Clarity AI acquires in-app climate engagement platform ecolytiq that analyzes real-time transaction data to quantify environmental footprints and delivers high-impact sustainability content, powered by behavioural science
Clarity AI has acquired ecolytiq to expand the capabilities of its AI-powered platform that helps individuals and organizations make more sustainable choices in their consumption and investments. ecolytiq’s platform, now part of Clarity AI’s suite, specializes in analyzing real-time transaction data to quantify environmental footprints and deliver high-impact sustainability content, powered by behavioural science and designed for measurable impact. Its white-label solutions have enabled banks and financial institutions across Europe and beyond to engage millions of consumers and business clients, fostering climate-positive behavior change through timely and compelling insights. By integrating ecolytiq’s consumer-centric platform, Clarity AI not only strengthens its consumer engagement capabilities, but also expands its reach as a comprehensive, tech-first sustainability provider. As part of the acquisition, Visa, which has a long-term partnership with ecolytiq, has become an investor and strategic partner of Clarity AI. David Lais, co-founder and managing director at ecolytiq, said that the acquisition supports the firm’s mission of helping individuals “drive positive climate impact at scale through their everyday purchasing decisions.”
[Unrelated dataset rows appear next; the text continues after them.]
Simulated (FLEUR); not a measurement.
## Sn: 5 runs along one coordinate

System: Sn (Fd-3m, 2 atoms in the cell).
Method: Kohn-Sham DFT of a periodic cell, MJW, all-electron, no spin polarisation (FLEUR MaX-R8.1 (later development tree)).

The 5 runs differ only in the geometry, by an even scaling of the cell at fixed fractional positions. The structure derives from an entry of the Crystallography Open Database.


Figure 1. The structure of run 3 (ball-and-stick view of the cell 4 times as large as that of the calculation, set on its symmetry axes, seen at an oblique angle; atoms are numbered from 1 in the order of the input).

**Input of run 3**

Temenos ranked the 4th most sustainable company in the world by TIME making it the highest-ranking Swiss company and the only core banking software provider in the top 40
Temenos has been ranked the 4th most sustainable company in the world by TIME magazine and Statista. Featured among 500 global sustainability leaders, Temenos is the highest-ranking Swiss company and the only core banking software provider in the top 40. The TIME ranking evaluates the world’s largest companies across more than 20 performance indicators, including ESG transparency, environmental impact, employee well-being, and corporate governance. Developed in partnership with Statista, the methodology places particular emphasis on companies’ climate commitments aligned with frameworks such as the Science Based Targets initiative (SBTi), as well as diversity, talent development, and the quality of sustainability reporting.
Supermicro’s data center solution enables deploying liquid-cooled AI infrastructure in three months with 20% lower TCO offering packages of pre-validated floor plans, rack elevations and bill of materials
Supermicro introduced its Data Center Building Block Solutions, designed to simplify the deployment of liquid-cooled AI infrastructure. The offering includes servers, storage, networking, racks, liquid cooling systems, software, services, and support. As an expansion of Supermicro’s System Building Block Solutions, DCBBS adopts a standardized, yet flexible solution architecture, vastly expanded in scope to handle the most demanding AI data center training and inference workloads, enabling easier data center planning, buildout, and operation – all while reducing cost. “Supermicro’s DCBBS enables clients to easily construct data center infrastructure with the fastest time-to-market and time-to-online advantage, deploying as quickly as three months,” said Charles Liang, president and CEO of Supermicro. “With our total solution coverage, including designing data center layouts and network topologies, power and battery backup-units, DCBBS simplifies and accelerates AI data center buildouts leading to reduced costs and improved quality.” DCBBS offers packages of pre-validated data center-level scalable units, including a 256-node AI Factory DCBBS scalable unit, designed to alleviate the burden of prolonged data center design by providing a streamlined package of floor plans, rack elevations, bill of materials, and more. Supermicro provides comprehensive first-party services to ensure project success, starting from consultation to on-site deployment and continued on-site support. DCBBS is customizable at the system-level, rack cluster-level, and data center-level to meet virtually any project requirements. Along with DLC-2 technology, DCBBS also helps customers save up to 40% power, reducing 60% data center footprint, and decreasing 40% water consumption, all of which leads to 20% lower TCO. Solutions from Supermicro include up to 256 Liquid Cooled 4U Supermicro NVIDIA HGX system nodes, each system equipped with 8 NVIDIA Blackwell GPUs (2,048 GPUs in total), interconnected with up to 800Gb/s NVIDIA Quantum-X800 InfiniBand or NVIDIA Spectrum X Ethernet networking platform. The compute fabric is supported by elastically scalable tiered storage with high-performance PCIe Gen5 NVMe, TCO optimized Data Lake nodes, and resilient management system nodes for continuous uninterrupted operation.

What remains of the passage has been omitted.